Allies Regroup After Kasserine Pass
Stung by the defeat at Kasserine Pass, Eisenhower moved quickly to address the weaknesses the battle had exposed. He revamped his intelligence operation, streamlined the Allied command structure and placed the hard-driving General George S. Patton, a daring tactician and master of tank warfare, in charge of the battered II Corps. Determined to restore discipline and morale, the swaggering general vowed to “kick the bastards out of Africa.”
While Allied supply networks improved, Axis logistics steadily deteriorated. Growing Allied air and naval superiority in the Mediterranean disrupted the vulnerable sea routes linking Italy and North Africa. With one-third of their supply ships sunk by the Allies, the German and Italian armies ran short on fuel, ammunition and spare parts.
The Allies soon regained the momentum on land. At the strategically important central Tunisian town of El Guettar, U.S. forces won their first major battle against German troops, demonstrating how quickly they had improved since Kasserine Pass. Six days after the port cities of Tunis and Bizerte fell on May 7, 1943, roughly 250,000 trapped Axis troops officially surrendered. Driving their own vehicles to prisoner-of-war camps, German and Italian soldiers formed a column 14 miles long.
Victory in North Africa Clears Path to Europe
The capture of North Africa came at a steep cost, with more than 18,000 American casualties in Tunisia alone. Yet the victory delivered huge military and psychological boosts to the Allied war effort. “In London there was, for the first time in the war, a real lifting of spirits,” Churchill recalled.
“The whole of the North African operations was a learning curve,” Hamilton says. By the campaign’s end, American forces operated more effectively alongside their British allies, and GIs had gained valuable combat experience against the Wehrmacht. As noted war correspondent Ernie Pyle observed, many GIs had undergone a profound transformation, adopting “a new professional outlook where killing is a craft.”

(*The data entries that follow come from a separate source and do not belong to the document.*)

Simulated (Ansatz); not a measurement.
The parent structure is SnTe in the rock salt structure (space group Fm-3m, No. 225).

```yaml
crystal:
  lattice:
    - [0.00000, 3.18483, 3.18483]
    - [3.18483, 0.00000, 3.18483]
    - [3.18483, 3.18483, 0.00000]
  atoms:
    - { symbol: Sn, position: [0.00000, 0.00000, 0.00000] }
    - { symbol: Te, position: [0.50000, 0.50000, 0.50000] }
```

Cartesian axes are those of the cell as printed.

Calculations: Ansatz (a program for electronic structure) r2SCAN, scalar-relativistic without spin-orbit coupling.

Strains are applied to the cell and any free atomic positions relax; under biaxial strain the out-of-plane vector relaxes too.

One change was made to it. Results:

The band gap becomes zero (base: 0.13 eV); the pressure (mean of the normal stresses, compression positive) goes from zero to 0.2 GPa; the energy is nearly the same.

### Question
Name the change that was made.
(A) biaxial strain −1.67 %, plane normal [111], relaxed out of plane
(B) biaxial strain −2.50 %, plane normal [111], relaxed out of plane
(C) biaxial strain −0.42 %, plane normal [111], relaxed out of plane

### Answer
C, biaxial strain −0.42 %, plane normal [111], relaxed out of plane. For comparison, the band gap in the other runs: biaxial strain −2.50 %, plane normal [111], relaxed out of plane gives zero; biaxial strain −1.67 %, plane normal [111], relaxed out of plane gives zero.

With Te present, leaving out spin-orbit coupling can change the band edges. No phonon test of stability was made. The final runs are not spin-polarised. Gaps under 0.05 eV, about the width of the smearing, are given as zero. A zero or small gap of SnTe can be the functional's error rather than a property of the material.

The North Africa campaign made Patton a national hero and put Eisenhower on the path to be named Supreme Commander of Allied Forces in Europe. His success coordinating Operation Torch—and integrating naval, air and ground troops from multiple nations—helped prepare him for the far larger challenge of overseeing the D-Day invasion.
From their springboard in North Africa, the Allies invaded Sicily in July 1943, then mainland Italy, opening a new front against Hitler’s empire. The road to Berlin would remain long and bloody, but victory in North Africa secured the gateway to Europe and marked a decisive step toward the defeat of Nazi Germany.